The federal government, through the ministry of environment, has lifted the ban placed on the export of wood.
It is recalled that the federal ministry of environment (FMOE) put wood export under lock and key some months back following the upsurge in the exportation of unprocessed woods. Due to ignorance or desperation, some exporters refused to follow the guidelines on woods that were allowable for export; they exported all manner of woods. This development drew the attention of the FMOE, leading to a ban on the activity. This also led to the seizure of 25 containers of unprocessed wood in one of the customs commands in four weeks.
But Ports Surveillance sighted a copy of a circular on the lifting of the ban signed by the Controller, Import and Export, Comptroller Othman AS, for the Comptroller-General of Customs sent to all area commands.
Dated 15 June, 2016, it reads: “Suspension of wood and wood products.
Furtherance to headquarters letter ref. no. NCS/T&T/I&E/021/S.51/VOL. VI dated 21st April, 2016, forwarded herewith is copy of a letter no. FMENV/HM/FOR/WM/966 dated 6th June, 2016 on the above subject matter.
I am directed to convey the Comptroller-General’s directive for the lifting of the earlier suspension on the export of wood and wood products.
For the purpose of emphasis and clarification, the attached Tariff and Trade headquarters circular no. 008/2016 is forwarded for guidance.

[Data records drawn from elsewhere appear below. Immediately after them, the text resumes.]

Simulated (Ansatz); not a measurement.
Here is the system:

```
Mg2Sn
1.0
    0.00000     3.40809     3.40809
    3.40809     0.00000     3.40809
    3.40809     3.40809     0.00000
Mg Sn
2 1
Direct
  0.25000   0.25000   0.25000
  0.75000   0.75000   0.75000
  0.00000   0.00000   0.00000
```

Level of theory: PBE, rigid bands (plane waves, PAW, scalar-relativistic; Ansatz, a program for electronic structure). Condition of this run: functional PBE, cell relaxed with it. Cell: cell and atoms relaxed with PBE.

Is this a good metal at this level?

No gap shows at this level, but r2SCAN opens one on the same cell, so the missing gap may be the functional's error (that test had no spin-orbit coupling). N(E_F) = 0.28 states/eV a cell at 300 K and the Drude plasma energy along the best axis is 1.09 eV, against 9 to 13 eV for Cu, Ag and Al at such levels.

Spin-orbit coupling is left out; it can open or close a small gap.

Ensure wide circulation with strict compliance, please,” the circular stated.
Speaking in his office recently, the public relations officer of the Tincan Island command of the Nigeria Customs Service, Superintendent of Customs, Chris Osunkwo said the command has been sensitizing groups and individuals on allowable wood export, even before the call on the suspension of the item. He said self-explanatory banners are displayed in the command to educate and enlighten the public on woods that are allowable for exports.
“We have been sensitizing groups on allowable wood exports. Not quite long the federal ministry of environment suspended wood export, but a circular suspending that order has been lifted.
“On the procedures for exportation, there is no way one can cut corners because it is open. Banners are displayed all over the place educating people, enlightening them on allowable wood export.
“If you look at it critically, if it passes the test, you go ahead; if it doesn’t, it will not be allowed for export,” Osunkwo explained.